What’s in a (Trail) Name?

I rolled into Damascus this morning, glad to have now finished with 3 of the 14 states that the AT meanders through.  It gives me the opportunity to reflect on exactly one month of being out on the trail.  Today a complete stranger gave me a ride to and from a Walmart 13 miles away so I could get my eyeglasses repaired.  This is typical of the acts of kindness that occur on the trail every day. All this guy would take from me in return was my heartfelt thanks.  But for me, it solved a big problem (being able to see).

This picture shows some of the folks with whom I shared space at the Greasy Creek Hostel last week as 5” of rain fell in less than 24 hours.  It was only my second rest day since starting my hike (tomorrow will be my third). The hosts at the Greasy Creek are really nice folks. Interestingly, they said that when they first started the hostel they had complaints from neighbors (yes, they have one) that landed them in court. It seems that the neighbors saw AT hikers coming to the hostel and thought that the owners were taking in homeless people. I’m not sure why that in itself is a problem but such is the impression that an AT thru hiker makes after weeks on the trail.

But the topic of today’s post concerns one of the more curious aspects of the AT hiker subculture – trail names. I emphasize that none of the folks in the above picture are associated with any of the trail names discussed below.

Despite that, let me assure you that the following conversation really did happen as I wandered about Hot Springs: “Hey Cur Dog, is that you?” “Gray Mountaineer! Good to see you again. Let’s get together for dinner tonight.  I’ll see if Witch Doctor can join us.  Tinkle and Doc might be around as well.” “Good, see you tonight around 6?” “Excellent.”

When I told the people with whom I worked that I was planning to retire and hike the AT, one of the first questions I was asked was “what’s your trail name”?  Honesty, I hadn’t a clue at the time that this was so important to thru hiking.  But I caught on quickly and learned that there are certain rules associated with it. For example, they are supposed to be given to you by another hiker.

I’ve now been on the trail long enough to get thoroughly acquainted with this aspect of AT hiking.  It is kind of like going into the witness protection program – at least for the period of time that you are on the trail you assume a new identity, tied up with your trail name.

It is just another aspect of thru hiking that seems pretty strange when looking in from the outside.  I mean, what is this phenomenon that leads grown men and women to clamor to be known not as Gloria or Jerry, not Brittany or Fred but instead as Zip Code, In Flux, Goddess or Thunderbuns?  I’m not making any of this up by the way.

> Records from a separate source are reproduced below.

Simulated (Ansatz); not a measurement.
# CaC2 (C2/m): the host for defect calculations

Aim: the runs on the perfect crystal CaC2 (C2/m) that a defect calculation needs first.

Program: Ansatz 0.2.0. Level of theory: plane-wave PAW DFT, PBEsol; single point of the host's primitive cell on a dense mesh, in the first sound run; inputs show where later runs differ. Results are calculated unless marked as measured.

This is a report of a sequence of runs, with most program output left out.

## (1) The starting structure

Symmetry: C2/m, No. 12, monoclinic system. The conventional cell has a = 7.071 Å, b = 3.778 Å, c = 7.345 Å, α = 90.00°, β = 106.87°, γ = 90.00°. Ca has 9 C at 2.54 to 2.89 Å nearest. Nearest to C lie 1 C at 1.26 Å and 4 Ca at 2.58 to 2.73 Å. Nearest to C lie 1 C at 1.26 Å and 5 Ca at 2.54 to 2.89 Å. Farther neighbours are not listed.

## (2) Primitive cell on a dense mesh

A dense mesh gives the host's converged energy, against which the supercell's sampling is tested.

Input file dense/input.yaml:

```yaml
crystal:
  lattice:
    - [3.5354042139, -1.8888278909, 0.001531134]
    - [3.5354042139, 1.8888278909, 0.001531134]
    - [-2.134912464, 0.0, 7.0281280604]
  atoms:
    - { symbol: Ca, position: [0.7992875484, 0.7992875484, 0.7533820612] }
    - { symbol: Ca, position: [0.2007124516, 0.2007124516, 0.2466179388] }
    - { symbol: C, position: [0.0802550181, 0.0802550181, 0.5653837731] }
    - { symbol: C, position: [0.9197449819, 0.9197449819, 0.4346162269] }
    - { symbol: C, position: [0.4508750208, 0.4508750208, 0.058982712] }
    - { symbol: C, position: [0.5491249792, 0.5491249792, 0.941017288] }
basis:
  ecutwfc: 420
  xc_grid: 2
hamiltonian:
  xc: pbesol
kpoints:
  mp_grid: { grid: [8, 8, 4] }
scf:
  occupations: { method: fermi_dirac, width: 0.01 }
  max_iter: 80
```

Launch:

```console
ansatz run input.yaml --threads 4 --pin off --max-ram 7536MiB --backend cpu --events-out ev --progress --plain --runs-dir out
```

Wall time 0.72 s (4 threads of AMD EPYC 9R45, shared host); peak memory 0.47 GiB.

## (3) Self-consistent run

Each name presents a mystery.  Did Gas Monkey get his name because of a propensity for flatulence? And does that make him proud of his name? What about Black Widow – certainly a disturbing name to be given. It turns out that she got that name when she discovered a black widow spider nest in a shelter.  Loyal readers of this blog, especially the recent Gimmee Shelter post, will understand that this is yet another reason that I am reluctant to stay in AT shelters. The etymology of Whistler seems straight forward enough but what do you make of someone named Drinkles? Ultimately, people don’t seem to really care about origins, just that they have a name.

Thunderbuns got his name for an act of heroism.  In the night, in the middle of a thunderstorm, he responded to multiple calls for help from fellow hikers who had not properly pitched their tents. Getting out of his own tent to help was noble but doing this dressed only in his skivvies bordered on the heroic.

Witch Doctor gets my vote for best trail name and the most interesting person that I’ve met so far on the trail.  Born and raised in Africa by missionaries, he returned to Africa as a missionary himself (and also played the role of physician’s assistant) before returning home to the US to retire.  His trail name is a natural.

At a trail magic event the other day the trail “magician/angel” turned to me and said “hey, are you Gray Beard”?  I was not amused.  Gray Beard is trying to set the age record for AT thru hiking – he is 81 (I hope I don’t look 81, at least not yet).   Putting that aside, Gray Beard has assumed legendary status on the trail. Most everyone knows of him and his record attempt.  I’ve run into him on several occasions.  His name is well deserved – he has a very full, very gray beard, kind of like what you’d expect to see on a California gold prospector from the 1800s.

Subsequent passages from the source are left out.